Mr. Mulloy: Our KPIs have increased drastically. We actually just had a meeting about cutting back a bit because we were just measuring and weighing — we’ve tied maintenance downtime; we tied cornmeal; we tied packaging loss — all the way across the board. The end-of-shift reports are now just huge spreadsheets of counts. It definitely helps us on a daily basis see where we have a problem. Everybody has an email now; the communication back and forth is great, but we count a lot more stuff than we ever did.

IBIE Roundtable

Is there such a thing as too much data?

Mr. Mulloy: If you’re not using it. Right now, we’re asking what we’re really using. We definitely need to know the downtime; you have to watch the waste numbers. Those are the big things you need to keep track of.

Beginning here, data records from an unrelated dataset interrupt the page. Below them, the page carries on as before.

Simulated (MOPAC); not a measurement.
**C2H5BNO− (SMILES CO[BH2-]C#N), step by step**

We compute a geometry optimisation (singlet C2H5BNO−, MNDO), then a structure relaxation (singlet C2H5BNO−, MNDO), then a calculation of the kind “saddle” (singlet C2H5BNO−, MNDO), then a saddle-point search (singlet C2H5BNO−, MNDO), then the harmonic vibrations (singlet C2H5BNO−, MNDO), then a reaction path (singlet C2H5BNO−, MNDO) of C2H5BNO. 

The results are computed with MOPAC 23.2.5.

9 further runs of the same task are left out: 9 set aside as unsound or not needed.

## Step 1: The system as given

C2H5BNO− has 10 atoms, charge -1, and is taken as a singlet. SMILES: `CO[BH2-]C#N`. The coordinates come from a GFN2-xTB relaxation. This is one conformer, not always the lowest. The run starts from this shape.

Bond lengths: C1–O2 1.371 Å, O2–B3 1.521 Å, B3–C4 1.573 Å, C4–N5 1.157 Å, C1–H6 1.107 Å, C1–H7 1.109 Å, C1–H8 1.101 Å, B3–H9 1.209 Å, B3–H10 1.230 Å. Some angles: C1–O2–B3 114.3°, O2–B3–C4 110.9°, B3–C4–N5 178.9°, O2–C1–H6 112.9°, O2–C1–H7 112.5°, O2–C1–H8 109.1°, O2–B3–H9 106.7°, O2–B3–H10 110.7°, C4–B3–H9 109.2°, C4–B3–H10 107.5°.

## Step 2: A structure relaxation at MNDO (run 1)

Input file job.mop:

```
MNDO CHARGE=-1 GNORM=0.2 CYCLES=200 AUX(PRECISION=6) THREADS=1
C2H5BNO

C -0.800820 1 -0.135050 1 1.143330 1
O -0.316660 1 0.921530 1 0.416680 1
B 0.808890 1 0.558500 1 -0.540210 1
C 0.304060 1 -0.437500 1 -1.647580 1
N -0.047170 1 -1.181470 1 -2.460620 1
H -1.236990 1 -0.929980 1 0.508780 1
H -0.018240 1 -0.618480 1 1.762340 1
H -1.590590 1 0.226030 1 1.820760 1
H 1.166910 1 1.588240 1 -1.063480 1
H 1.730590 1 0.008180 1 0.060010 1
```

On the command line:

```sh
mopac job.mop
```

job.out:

We have daily reports that go out per shift, not counting the shift meeting or the tailgate meeting. We haven’t done much with ScreenScape formats or anything like that yet, but we’re talking about putting that into the plant a little more so we have a better understanding of what’s coming and when. And that can even help with some of the different trainings and different information like GMPs.

Mr. Heiser: With our production and quality data, we’re capturing it in real time. We do struggle with the things that John’s talking about. We have to stop and ask, ‘Do we really need to be measuring this? Are we really using this information?’ We have the ability to gather so much information, but we’re not always doing anything with it. And that’s a sin.

But on the maintenance side, we’re trying to eliminate the paperwork. The bad thing about paperwork is that it gets put in a drawer. And if you want to know what’s in it, you have to figure out what drawer it’s in. We’re trying to log all our data — what happens in production, what happens in maintenance — into our computer systems. That way, it’s organized, and it’s easier to find and go back through.

Our maintenance personnel have iPads, and their procedures are loaded onto them. They record what they’re doing when they’re out there doing it, rather than going back and filling out a paper report.

When you gather data, how are you communicating it with the employees?

Mr. Heiser: We use iPads, and we have TV screens in the plant that display the real-time data.

If you think about your phone or your Apple Watch, it gives you an idea of how well you did today with your steps or fitness. That’s what we’ve got to do with data; we need to make it more available and in real time so we can have a yardstick throughout the day rather than the end of the day.

Brandon Heiser is chief operating officer at Roskam Baking.
For years, we would have our supervisor sit down at the end of the shift and fill out this report. The problem is that it’s left to the memory about what did happen and what didn’t really happen. We tend to forget some of the bad things, and we forget some of the good things, too. I think it’s a cultural mindset of making sure the people who make things happen are involved and feel it’s relevant. One of the biggest sins is when people fill out information and don’t think it’s valuable. Therefore, it’s not actionable.

 

Mr. Dearduff: You might call that ‘visual management,’ and we do the same thing. We’ve got monitors three different places in the bakery that display the at-the-moment Redzone information, which is line efficiency, OEE and all those other measures you’re looking for. That’s where supervisor huddles happen; our supervisors are carrying the iPad, and you’ll see them walking through a packaging line and meeting with employees who might even be packaging at the moment. It’s all about visual; it’s all about having something immediately available to you so you can make a game-time change. Technology is playing a big role in how we communicate to employees.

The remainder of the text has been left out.